I was at work on Saturday morning when my boss came up to me. He says(lil sis) to me, "I just heard about your project on 680 News in the car on my way here." I thought to myself, "Wow! I can't believe it! This is huge!"
"I did a little research after work, and it turns out that our story has been published all across Canada. A quick Google search showed me that this article has been published in newspapers from Lethbridge, Alberta to St. John's, Newfoundland, and a whole bunch of places in between. In addition to local papers, I also found our story up on the Macleans website, the CBC's website, Yahoo.ca, Canoe, and the Sympatico page.
Even now, I just saw a headline on Toronto's CP24 channel about us. Last night, I saw our headline on CTV Newsnet.
To be honest, I feel it's a little mind-blowing. We're just four students from Toronto. We're not doing this project for any sort of fame. We're doing it because we want to do something big and exciting."
... considering the university students of superior intellect who'd done the very same a few months prior enjoyed wide exposure and these guys made it a point to be media whores from the beginning, it really must have been a shock. That whole angle about how non of them have any telecommunications experience and were all just lowly college level dipshits was fresh, a real tear jerker that had me all broken up.
"Right now, it looks like the school doesn't want any students on the roof. The exception to this may be Gino, who runs Sky 1 Communications, a very fine satellite company"

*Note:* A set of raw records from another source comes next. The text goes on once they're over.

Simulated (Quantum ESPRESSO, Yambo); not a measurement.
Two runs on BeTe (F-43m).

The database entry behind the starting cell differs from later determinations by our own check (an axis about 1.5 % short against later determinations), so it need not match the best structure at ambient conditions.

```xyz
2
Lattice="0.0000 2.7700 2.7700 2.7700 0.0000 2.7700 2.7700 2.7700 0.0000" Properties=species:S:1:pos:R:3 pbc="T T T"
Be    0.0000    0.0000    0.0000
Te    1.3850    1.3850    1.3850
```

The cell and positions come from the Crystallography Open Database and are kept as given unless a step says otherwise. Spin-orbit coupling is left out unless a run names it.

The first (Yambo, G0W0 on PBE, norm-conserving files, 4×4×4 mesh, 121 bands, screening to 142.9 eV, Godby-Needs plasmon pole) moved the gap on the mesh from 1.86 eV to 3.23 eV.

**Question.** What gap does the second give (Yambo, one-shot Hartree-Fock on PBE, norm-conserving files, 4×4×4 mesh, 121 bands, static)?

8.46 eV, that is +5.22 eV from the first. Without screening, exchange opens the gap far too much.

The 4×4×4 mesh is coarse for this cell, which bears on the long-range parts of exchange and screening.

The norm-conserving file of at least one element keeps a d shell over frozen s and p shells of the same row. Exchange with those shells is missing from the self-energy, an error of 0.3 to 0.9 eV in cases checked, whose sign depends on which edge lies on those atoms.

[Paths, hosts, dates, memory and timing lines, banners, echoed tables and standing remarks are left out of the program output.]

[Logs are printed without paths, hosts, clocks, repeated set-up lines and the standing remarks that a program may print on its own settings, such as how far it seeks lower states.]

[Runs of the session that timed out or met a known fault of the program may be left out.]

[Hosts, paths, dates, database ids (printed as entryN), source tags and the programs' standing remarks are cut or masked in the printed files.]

Cunti has a background in satellite communication systems and was working in the broadcasting industry when he decided to upgrade his education and wireless communication skills at Humber. Cunti, 34, is the president of Humber’s Telecom Club and holds an advanced broadcasting licence in amateur radio. He lives in Toronto"
"Of course, we've been busy for real lately. There's a whole bunch of new stuff going on. Exciting stuff!
For instance, we soldered the connectors to the control wires for our antenna's rotor. After all that was said and done, we were able to control the movement of our antenna from inside room N214. Here's a few pictures of us working on that."
Then there's an action picture where the posers are holding up an end of wire... it didn't look that heavy?http://www.operationfirstcontact.com/blog/episode16.htm
"Also, we're in the process of implementing a new piece of equipment into our communication system, called a TNC (terminal node controller). This magic box (joke?) will allow us to exchange data packets back and forth with the space station. "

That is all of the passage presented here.